If I want you to leave this page with only one sentence, it would be this: “The sooner you start coding, the deeper you get stuck.”

When you face a programming problem, just don’t start coding the first idea that comes to your mind. Move back and look at it. Think about it. Think about it hard because there are overwhelming chances that the first idea is not the best one. Even if it gives you a correct solution, it will probably require more effort, take more space and be less efficient.

The example I am giving you here might seem a little obvious but extend it to other problems and you will get my point.

Let us write a program to list all factors of a given integer n. I am coding the first idea I had. Here it is:

void printFactors(int n)
{
	for(int i = 1; i <= n; ++i)
	{
		if ( n % i == 0)
			cout << i << ", ";
	}
}

Yes the solution is correct. And if you want the factors of a few small numbers, its fine too. But think about it. Our function does a hell lot of useless operations. It continues the loop till 'n' while no factor of 'n' can be greater than 'n/2' except for 'n' itself. So we can make 'i <= n/2' instead of 'i <= n' and then print n.

Now wait a minute… what if 'n' is odd? There is 50% chance that it is. If it is odd, we keep dividing it by numbers like 4, 6, 8, 10 and so on which is useless. So we can divide 'n' by 2 in the beginning and then know if we only need to divide it by odd numbers.

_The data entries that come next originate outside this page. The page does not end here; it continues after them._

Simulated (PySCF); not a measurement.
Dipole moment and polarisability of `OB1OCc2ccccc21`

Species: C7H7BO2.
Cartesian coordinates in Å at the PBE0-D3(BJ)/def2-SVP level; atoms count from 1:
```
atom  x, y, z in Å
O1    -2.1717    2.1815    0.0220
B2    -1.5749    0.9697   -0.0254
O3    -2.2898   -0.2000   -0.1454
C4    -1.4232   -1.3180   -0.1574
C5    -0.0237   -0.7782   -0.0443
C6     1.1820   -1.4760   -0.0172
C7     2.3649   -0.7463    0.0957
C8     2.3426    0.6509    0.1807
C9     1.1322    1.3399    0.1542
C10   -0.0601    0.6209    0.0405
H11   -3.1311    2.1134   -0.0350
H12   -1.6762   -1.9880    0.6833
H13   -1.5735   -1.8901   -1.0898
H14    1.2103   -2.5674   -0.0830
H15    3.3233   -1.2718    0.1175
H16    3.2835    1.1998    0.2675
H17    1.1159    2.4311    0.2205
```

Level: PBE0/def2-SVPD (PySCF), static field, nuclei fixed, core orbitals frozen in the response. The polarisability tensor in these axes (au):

Well… it seems thats about it. But it is not. Let us assume n = 10. When i = 2, then dividing 10 by 2 gives no remainder and 2 is a factor. But the number we multiply 2 with i.e. 5, is also a factor right? So along with i, n/i is a factor too. If we run the loop with this to n/2, we get double entries for all the factors. So we reduce the upper limit of i from n/2 to the square root of n. Now let me code this for you.

void printFactors(int n)
{
	int limit = sqrt( (float)n); //sqrt() needs a float, double or long double argument

	int increment;
	if(n % 2 == 0)
		increment = 1;
	else
		increment = 2;

	for(int i = 1; i <= limit; i+= increment)
	{
		if (n % i == 0)
		cout << i << ", " << n/i << ", ";
	}

	cout << n;
}

To prove the improvement in efficiency, the first function took 40 seconds for 100 large numbers and the latter took only 1 second for the same. That is 40 times faster.

This solution took more effort and space but was much more efficient than the previous one. And it doesn't print the factors in order but that can be arranged. A good program design for a bigger problem which comes after thinking hard will very likely give you all the three advantages.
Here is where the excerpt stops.